Most of the songs by Gounod were published in six volumes of twenty songs each: four recueils by Choudens and two by Lemoine. In the broadest terms Choudens Volume 1 (perhaps the most useful for the singer of today) contains songs from the 1840s and early 1850s; Volume 2 has songs from the middle 1860s; Volume 3, published after Gounod’s three-year-long visit to England, contains the songs from the early 1870s (an exception to this is Où voulez-vous aller?, the earliest of the Gounod mélodies). This recueil also includes a number of songs composed outside France, and originally in English. Volume 4 of the Choudens collection is almost entirely given over to extracts from the operas. The two Lemoine volumes contain music written between 1871 and 1887 and could safely be said to contain most of the composer’s late songs. The list of the poets on the title pages makes fascinating reading, with the earlier volumes showing a higher class of poetic collaborator than the later. In Choudens Volume 1 for example we see a lineup of Victor Hugo, Alfred de Musset, Théodore de Banville and La Fontaine; Gounod’s settings of Lamartine actually pre-date that poet’s alliance with the composer Niedermeyer in Le lac, a song which was said to have inspired Gounod, whereas the boot was on the other foot; Béranger is a survivor from the days of the romance and chanson, also set by Schumann, no less, in Die Kartenlegerin; Baïf and Passerat show the composer’s interest in sixteenth-century poetry and in the use of pastiche ‘madrigal’ style (represented by Le temps des roses and the Sir Philip Sidney setting on the second disc in this set) which was to remain an expressive device for Bizet, Fauré and Reynaldo Hahn—as well as for Debussy and Ravel on a somewhat more exalted level, and even for Poulenc in playful mode. On the other hand the later Choudens volumes, apart from a single item of Gautier, show a falling-off of literary merit with the increasing appearance of names of men of the theatre such as Émile Augier and Gounod’s faithful librettist Jules Barbier, who became a type of poet and jack-of-all-trades translator-in-residence for the composer.
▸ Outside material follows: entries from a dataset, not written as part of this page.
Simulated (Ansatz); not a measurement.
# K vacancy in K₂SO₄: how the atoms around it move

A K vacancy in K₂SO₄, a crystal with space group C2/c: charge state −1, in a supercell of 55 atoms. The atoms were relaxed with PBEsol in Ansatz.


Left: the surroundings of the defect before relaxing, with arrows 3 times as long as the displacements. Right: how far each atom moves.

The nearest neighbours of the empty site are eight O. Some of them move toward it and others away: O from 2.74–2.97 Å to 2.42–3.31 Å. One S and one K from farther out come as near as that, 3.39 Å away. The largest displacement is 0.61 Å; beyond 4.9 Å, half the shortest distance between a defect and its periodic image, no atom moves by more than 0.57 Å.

As one turns the pages of later volumes, increasingly filled with extracts from opera and oratorio, it is clear that Gounod’s multifarious efforts in the theatre, concert hall and church increased his sense of artistic mission and self-importance. So much worse for the mélodie. He had begun his career in the early days of romanticism as a song-writer in the reign of Louis-Philippe, but he achieved his greatest operatic successes during the Second Empire, a heavily ornate and artificial era geared to the success of ambitious enterprises instantly grateful to ear and eye. In this period when the operettas of Offenbach and the musical spectacles of Meyerbeer were the touchstones of achievement, the uncomplicated sunlight we can feel in the younger man’s first songs was blocked all too soon by the velvet curtains and plush of imperial decadence. This is gradually evident if one sits down to play through the Gounod songs at a sitting. At first the project is unalloyed pleasure. One is utterly delighted by Gounod’s melodic genius, his talent for creating long flowing lines (only surpassed by Fauré) and his instinct for the harmonie juste. There is no one else gifted in precisely the same way in the whole genre of French song, and it is here (as well as a shared tendency to compose ‘songs without words’ for piano) that a comparison to his friend Mendelssohn comes to mind, whose matchless earlier songs also seem more lively and inspired than those of the final years. The more one looks into their later works, the more one feels that the two composers were not improved by the demands of fame, and that in both their cases the idolization of the English public was a mixed blessing; both seemed to have adopted a style suitable for the taste of their British audiences and the pomposities of gigantic music festivals.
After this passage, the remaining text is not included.